Wait For It… a blog by Andy Ross

Competitive Napkin Folding

Posted on July 6, 2010

This is an official announcement: I, Andy Ross, am returning to the world of competitive napkin folding.

Many of my fans may be shocked by this. When I retired from competition, I vowed never to return to professional napkin folding. At the time those were my intentions. But, times have changed.

There are still the same problems I spoke out against inside the World Napkin Folding Federation—rampant commercialism, lack of standardized linen thread count, little to no safety oversight. But, today this grand sport faces a bigger danger. That danger’s name is Freddy “Creaser” Plimpton.

We’ve all seen his smug face on the jumbo screen. We’ve watched him prancing around onstage, showboating. Tell me, is a bright red cloth napkin appropriate for a family-friendly competition? Freddy Plimpton seems to think so.

The hubris this man displays—it’s like something out of Sophocles. Not only does he pimp his line of “Creaser Brand Napkin Rings” in clear violation of WNFF sponsorship guidelines, but he dares use the WNFF logo on the packaging. That logo used to mean something noble and pure. I believe it still can.

Who is this “Creaser” Plimpton, anyway? Just some schmuck with a few swans and a napkin crown under his belt. Would he even recognize the great napkin folders of yore? Gus Hedge? Nellie Dinkels? Lon McSundry? These were professional napkinners of honor. These were gladiators.
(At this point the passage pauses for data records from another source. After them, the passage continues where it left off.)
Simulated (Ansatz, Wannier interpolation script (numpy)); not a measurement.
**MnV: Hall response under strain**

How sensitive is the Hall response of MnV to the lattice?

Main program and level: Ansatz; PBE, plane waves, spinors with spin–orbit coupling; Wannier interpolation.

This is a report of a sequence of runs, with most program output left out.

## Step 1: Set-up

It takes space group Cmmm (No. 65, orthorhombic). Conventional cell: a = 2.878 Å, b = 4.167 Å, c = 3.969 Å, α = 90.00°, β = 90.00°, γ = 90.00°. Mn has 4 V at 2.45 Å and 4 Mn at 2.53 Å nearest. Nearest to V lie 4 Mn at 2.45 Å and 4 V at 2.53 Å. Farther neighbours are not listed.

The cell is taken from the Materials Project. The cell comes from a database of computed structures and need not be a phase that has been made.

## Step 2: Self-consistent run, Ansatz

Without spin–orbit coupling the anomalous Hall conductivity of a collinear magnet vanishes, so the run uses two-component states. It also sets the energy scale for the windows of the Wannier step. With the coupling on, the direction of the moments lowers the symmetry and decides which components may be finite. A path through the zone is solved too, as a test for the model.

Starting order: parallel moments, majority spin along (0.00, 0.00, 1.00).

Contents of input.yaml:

When I was four years old, I saw Gus Hedge fold a standard white table napkin into a koala climbing a eucalyptus tree. He took one corner, wiggled it, and the koala waved. That’s when I knew this was the life for me. Freddie Plimpton wouldn’t know a koala if it fell in his lap, light-headed from the low nutritional value of eucalyptus.

So, I’ve decided leave behind my inspiration speaking tours and my series of napkin-folding mystery novels and return to professional napkin folding. “Creasor” Plimpton had better watch his back, because I haven’t spent these last five years simply resting on my laurels. I’ve been developing entirely new categories of napkin folds.

Next month, you can come watch me at the regional qualifier at the Red Roof Inn in Paramus. I’ll be in Conference Room B putting the finishing touches on my new masterpiece. Prepare yourself for ... The Linen Phoenix.